Britain considers tough Australia-style border controls
LONDON (Reuters) - Britain is considering introducing much tougher border controls and may oblige visitors from "high-risk" countries to hand over a returnable cash bond to deter them from overstaying their visas, its deputy prime minister said on Friday.
"We need an immigration system that is zero-tolerant towards abuse," Nick Clegg said in his toughest speech on the subject yet, talking of a "crisis of public confidence" in the immigration system.
Clegg said he had asked the home office or interior ministry to look at starting a pilot scheme for the cash bonds. A similar system is used by Australia.
He did not say which countries he regarded as "high-risk" or how much the bonds would be, but a government source said the sum would be variable and could be at least 1,000 pounds.
The issue of immigration is sensitive, not least because the Conservative/Liberal Democrat coalition government says it is still anxious to attract foreign nationals to help it compete in what it calls "a global race" against surging economies like China and Brazil.
But opinion polls show many Britons want the current system tightened and are concerned about the expected arrival of thousands of Romanians and Bulgarians next year when European Union freedom of movement restrictions on those two countries are lifted.
The country's three main political parties are also under growing pressure from the increasingly popular UK Independence Party (UKIP) which talks tough on immigration and has spoken of Britain's inability to police its own borders.
UKIP wants Britain to leave the EU, in part so it can better control its borders, and came a surprise second in an election for a parliamentary seat this month, piling pressure on the government to respond.
Clegg, who is also the leader of the Liberal Democrat party, told an audience in London the government would increase the cash penalty for employers who hire illegal immigrants from 10,000 pounds per worker to a much higher unspecified figure, saying he personally favoured doubling it.
He also spoke of trying to move away from government-funded translation services for immigrants, saying it might be better to refer them onto English-language courses in time and to stop paying for translation if they failed to "stick with" courses.

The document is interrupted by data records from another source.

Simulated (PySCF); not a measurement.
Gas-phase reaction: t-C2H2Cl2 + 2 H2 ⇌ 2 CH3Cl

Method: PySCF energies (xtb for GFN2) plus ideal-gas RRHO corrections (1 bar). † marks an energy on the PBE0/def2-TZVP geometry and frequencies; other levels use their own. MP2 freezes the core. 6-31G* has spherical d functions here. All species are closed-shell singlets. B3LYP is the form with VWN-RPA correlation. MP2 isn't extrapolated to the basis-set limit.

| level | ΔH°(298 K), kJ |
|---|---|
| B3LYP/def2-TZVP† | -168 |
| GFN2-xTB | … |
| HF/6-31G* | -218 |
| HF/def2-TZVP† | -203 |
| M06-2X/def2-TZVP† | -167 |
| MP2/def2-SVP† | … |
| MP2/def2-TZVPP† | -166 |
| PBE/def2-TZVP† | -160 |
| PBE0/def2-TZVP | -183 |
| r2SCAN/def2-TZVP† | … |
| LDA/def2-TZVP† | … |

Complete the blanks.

Clegg backed away from a previous pledge, which has not been implemented, to give amnesties to illegal immigrants after ten years.
Vince Cable, the business minister, said he was concerned that skilled foreign nationals continue to be allowed to come and go freely in an interview on Thursday, signalling tensions within the coalition over the issue.
Prime Minister David Cameron is due to deliver a speech on immigration on Monday.